Whittaker solver timings

The Whittaker-smoothing-based algorithms in pybaselines make use of the banded structure of the linear system to reduce the computation time.

This example shows the difference in computation times of the asymmetic least squares (asls()) algorithm when using the banded solver from Scipy (solveh_banded) and the banded solver from the optional dependency pentapy. In addition, the time it takes when solving the system using sparse matrices rather than the banded matrices is compared, since most other libraries use the sparse solution.

Compared to the time required to solve using sparse matrices, Scipy's banded solver is ~50-70% faster and pentapy's banded solver is ~70-90% faster, ultimately reducing the computation time by about an order of magnitude.

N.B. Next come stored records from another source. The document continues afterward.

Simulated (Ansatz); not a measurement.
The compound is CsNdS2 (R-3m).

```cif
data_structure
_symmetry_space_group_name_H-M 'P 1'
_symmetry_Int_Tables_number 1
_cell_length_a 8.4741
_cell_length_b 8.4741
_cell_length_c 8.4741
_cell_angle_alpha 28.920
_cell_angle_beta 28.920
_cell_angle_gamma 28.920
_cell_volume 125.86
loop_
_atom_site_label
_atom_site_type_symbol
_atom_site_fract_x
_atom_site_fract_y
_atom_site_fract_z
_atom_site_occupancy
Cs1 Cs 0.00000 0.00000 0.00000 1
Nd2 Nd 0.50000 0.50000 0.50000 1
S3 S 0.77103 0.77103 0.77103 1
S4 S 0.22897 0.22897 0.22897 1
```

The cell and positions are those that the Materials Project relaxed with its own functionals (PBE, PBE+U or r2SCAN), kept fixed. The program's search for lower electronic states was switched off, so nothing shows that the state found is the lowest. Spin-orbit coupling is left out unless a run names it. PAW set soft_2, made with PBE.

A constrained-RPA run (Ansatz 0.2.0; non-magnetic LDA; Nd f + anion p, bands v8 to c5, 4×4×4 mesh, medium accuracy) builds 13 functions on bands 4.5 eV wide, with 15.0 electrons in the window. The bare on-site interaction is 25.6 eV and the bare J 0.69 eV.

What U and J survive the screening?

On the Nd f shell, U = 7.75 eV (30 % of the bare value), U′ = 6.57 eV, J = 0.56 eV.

Note that the performance of solving the sparse system can be improved by using CHOLMOD from SuiteSparse, which has Python bindings provided by scikit-sparse.

import time
import warnings

import matplotlib.pyplot as plt
import numpy as np
from scipy.sparse.linalg import spsolve

from pybaselines import _banded_utils, whittaker
from pybaselines.utils import difference_matrix, gaussian, relative_difference


def sparse_asls(data, lam=1e6, p=1e-2, diff_order=2, max_iter=50, tol=1e-3, weights=None):
    """
    A sparse version of the asymmetric least squares (AsLS) algorithm.

    References
    ----------
    Eilers, P. A Perfect Smoother. Analytical Chemistry, 2003, 75(14), 3631-3636.

    """
    y = np.asarray_chkfinite(data)
    num_y = len(y)
    if weights is None:
        weight_array = np.ones(num_y)
    else:
        weight_array = np.asarray(weights)
        if len(weight_array) != num_y:
            raise ValueError('data and weights must have the same length')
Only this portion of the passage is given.